…these who are here should state what crime they found in me when I stood before the Sanhedrin—unless it was this one thing I shouted as I stood in their presence: ‘It is concerning the resurrection of the dead that I am on trial before you today.’” (Acts 24:20(b)-21 NIV)

“Then I asked, ‘Who are you, Lord?’

“ ‘I am Jesus, whom you are persecuting,’ the Lord replied. ‘Now get up and stand on your feet. I have appeared to you to appoint you as a servant and as a witness of what you have seen and will see of me. I will rescue you from your own people and from the Gentiles. I am sending you to them to open their eyes and turn them from darkness to light, and from the power of Satan to God, so that they may receive forgiveness of sins and a place among those who are sanctified by faith in me.’ (Acts 26:15-18 NIV)

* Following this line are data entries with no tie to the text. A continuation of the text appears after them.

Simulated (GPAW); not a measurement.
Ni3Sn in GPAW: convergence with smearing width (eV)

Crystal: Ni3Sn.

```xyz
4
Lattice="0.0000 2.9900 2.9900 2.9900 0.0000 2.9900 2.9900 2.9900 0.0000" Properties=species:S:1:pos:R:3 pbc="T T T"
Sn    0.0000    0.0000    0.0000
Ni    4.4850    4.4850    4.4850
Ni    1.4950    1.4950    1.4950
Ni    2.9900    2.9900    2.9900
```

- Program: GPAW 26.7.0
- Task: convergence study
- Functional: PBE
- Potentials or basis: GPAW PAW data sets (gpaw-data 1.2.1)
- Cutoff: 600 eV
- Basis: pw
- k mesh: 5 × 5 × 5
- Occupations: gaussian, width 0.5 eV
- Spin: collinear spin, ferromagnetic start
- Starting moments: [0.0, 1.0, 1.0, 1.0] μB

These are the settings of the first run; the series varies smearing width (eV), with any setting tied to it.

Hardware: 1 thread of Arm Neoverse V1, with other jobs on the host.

Some who study the prophetic warnings given to Paul prior to his final journey to Jerusalem believe Paul overrode God’s voice and plunged into unnecessary danger. Others believe Paul was more focused on reaching both Jews and Gentiles with the Gospel than risk management.
Whatever side of that argument you favor, Acts 24-28 pictures the accused and arrested Paul taking advantage of illuminated cracks shining through seemingly closed doors all the way from Jerusalem to Rome. The result was that he escaped certain death and continued preaching the resurrection of Jesus to the upper tiers of Jewish and Gentile power.

I know God’s ways are not our ways but my humanity is often uncomfortable with the idea that unjust accusations and imprisonment could be the best way to open doors for the Gospel. My first reaction to contemporary situations where the Gospel seems silenced by powerful opposition too often takes the form of hand-wringing or doom saying.

Paul’s mindset in Acts 24-28 encourages me to take another approach. His thoughts and words show conviction that the eternal presence of Jesus illuminates potentially disastrous situations. This mindset enabled him to be bold in every circumstance recorded in his last missionary journey.

In the beginning was the Word, and the Word was with God, and the Word was God. He was with God in the beginning. Through him all things were made; without him nothing was made that has been made. In him was life, and that life was the light of all mankind. The light shines in the darkness, and the darkness has not overcome it (John 1:1-4).

John 1:1-4 reveals the immense power Jesus had shown to Paul, not only at his conversion, but in so many ways after. Meditate on these verses and ask to see the light of Jesus’ resurrection shining through a door you thought was closed or a circumstance you’ve thought was hopeless.